Saturday, December 1, 2007

Europe's biggest iron Christmas tree

Some days Blogger seems to have its own ideas about vertical orientation of photos, i.e. it doesn't like it. Oh, well.

This is Europe's largest, tallest iron/metal Christmas tree, right here in the main square of Porto. It is actually pretty cool to watch as it cycles through half a dozen light settings of different colors and combinations. And it is indeed big. The urge to have the biggest whatever is interesting. Sandy just told me about some guy in Denmark who has the world's biggest red and white Christmas heart (very traditional in Denmark) in his lawn.

The big tree in Porto is also paradoxically surrounded by a square than ranges from baroque to 19th century modern. So the ultra- modern tree is an interesting fit.

Ironically, it really got me in the Christmas mood more than anything has so far. All through the streets loudspeakers are playing lots of Christmas songs, mostly in English. I guess Christmas has been globalized here to some degree. There seems to be a global imaginary about Christmas that now centers on a very American version of a traditional English Christmas. White Christmases in places that don't get much snow.

Too bad in a number of ways. I remember finding it very refreshing that Christmas in some Latin American places used to be much more centered on the Three Kings, camels, palm trees and a few modest presents on Jan. 6 (Three Kings Day).

2 comments:

LivelyClamor said...

HI!
I was just wondering whether the Christmas holiday explosion happens this early in Europe when I checked this blog. Apparently, it does. Here, they started stocking (no pun intended, but I'll take it) stores before the Halloween stuff came down. And one of our most popular radio stations plays nothing but Christmas Musak starting earlier and earlier -- this year, they started the day after Thanksgiving, which has been devoured by the Christmas stampede. The only place I saw Thanksgiving decorations this year was at my chiropractor's office. They go all out and pull out all the stops for every holiday -- Easter, Valentine's Day, Halloween, Thanksgiving, Christmas and probably a few more. Stuff goes everywhere. On the walls, the reception desk, the wall shelves behind the reception desk, the bookshelves in the rooms,
every available nook and cranny including lurking on top of the plastic covers of the fluorescent ceiling lights!
This year, someone I used to know, who is not a Christian, posted a rageful rant about both the religious and the commercial side of Christmas and the consumer mentality and that he felt that it was all in his face. Unfortunately there was nothing interesting or redeeming about his post (it was on the blog part of his my space page), just an f-every-other-word in various "let's tack it onto this noun and make an adverb from that one" guises. I just had to shake my head. Humbug, indeed.

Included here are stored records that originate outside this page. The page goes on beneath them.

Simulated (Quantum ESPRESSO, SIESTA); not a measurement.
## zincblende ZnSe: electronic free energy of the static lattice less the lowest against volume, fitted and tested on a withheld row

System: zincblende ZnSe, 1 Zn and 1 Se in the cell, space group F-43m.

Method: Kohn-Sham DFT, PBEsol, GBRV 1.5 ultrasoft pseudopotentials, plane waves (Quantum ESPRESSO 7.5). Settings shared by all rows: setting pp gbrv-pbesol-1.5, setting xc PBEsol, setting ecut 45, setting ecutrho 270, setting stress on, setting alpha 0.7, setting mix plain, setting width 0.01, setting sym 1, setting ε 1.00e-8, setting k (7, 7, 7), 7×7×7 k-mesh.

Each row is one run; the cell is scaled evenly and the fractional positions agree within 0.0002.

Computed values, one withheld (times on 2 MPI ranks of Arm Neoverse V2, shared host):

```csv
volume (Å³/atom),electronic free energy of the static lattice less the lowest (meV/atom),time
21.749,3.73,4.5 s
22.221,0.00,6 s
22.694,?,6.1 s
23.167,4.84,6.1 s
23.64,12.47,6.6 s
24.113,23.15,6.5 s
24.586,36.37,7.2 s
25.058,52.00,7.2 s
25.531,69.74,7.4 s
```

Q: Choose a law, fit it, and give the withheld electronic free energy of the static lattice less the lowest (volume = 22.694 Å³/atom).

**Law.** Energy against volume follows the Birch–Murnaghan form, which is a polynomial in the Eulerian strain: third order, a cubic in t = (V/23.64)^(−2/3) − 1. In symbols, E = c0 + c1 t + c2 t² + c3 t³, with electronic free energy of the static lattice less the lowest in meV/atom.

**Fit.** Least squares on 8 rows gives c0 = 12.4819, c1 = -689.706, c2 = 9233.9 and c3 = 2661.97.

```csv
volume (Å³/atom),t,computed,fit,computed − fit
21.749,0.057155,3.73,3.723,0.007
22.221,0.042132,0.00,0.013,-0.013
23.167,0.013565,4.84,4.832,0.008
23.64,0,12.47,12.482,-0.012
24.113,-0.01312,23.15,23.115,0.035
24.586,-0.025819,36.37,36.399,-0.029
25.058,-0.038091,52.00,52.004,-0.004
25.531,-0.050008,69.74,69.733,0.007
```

I'm happily pagan but still celebrate Christmas, and have lots of good memories about Christmases past, including all the nativity scenes with a desert emphasis and the big star, which we all happily drew and painted in school before it became politically incorrect. (We'll charitably not mention how awfully I must have drawn camels!) It was also an interesting adventure moving from snow-visited Northern New Mexico to San Diego when I was six: and trying to figure out how Santa Claus was going to maneuver into this city without snow and our apartment without a chimney. (My mom got creative and said he makes himself small enough to drop down the kitchen vent, then gets back to normal size, leaves the loot, and walks out the front door.) I love the music, if I can hide from the watered down stuff that passes for Christmas music. Here's hoping I can focus on work though... there seem to be quite a few holiday-related distractions about, if pleasant ones, this year.

I don't like the commercial stuff, either, though. (Darn Muggles...) But I appreciate the brightness the actual holyday stuff brings to this time of the otherwise gloomy and wet year. ANd this weekend has been gloomy and wet: snow flurries till the wind changed, wind and rain next. We're inland. The coast got clobbered with hurricane force wind. A perfect time to go home and hole up in front of a nice cozy fire and stay pretty much put.

Rhetorical question: Can our society please celebrate the Christmas spirit and reverence of evergreens by NOT killing eighty foot fir and spruce trees to prop up in public squares in big cities and dress in lights???? (What did those trees ever do to YOU?)

Joe Straubhaar said...

I guess one advantage of using "trees" made out of iron construction scaffolding for your desired huge tree effect is that they don't involve the direct cutting of real trees. But I am sure getting and processing all that iron has some consequences, too.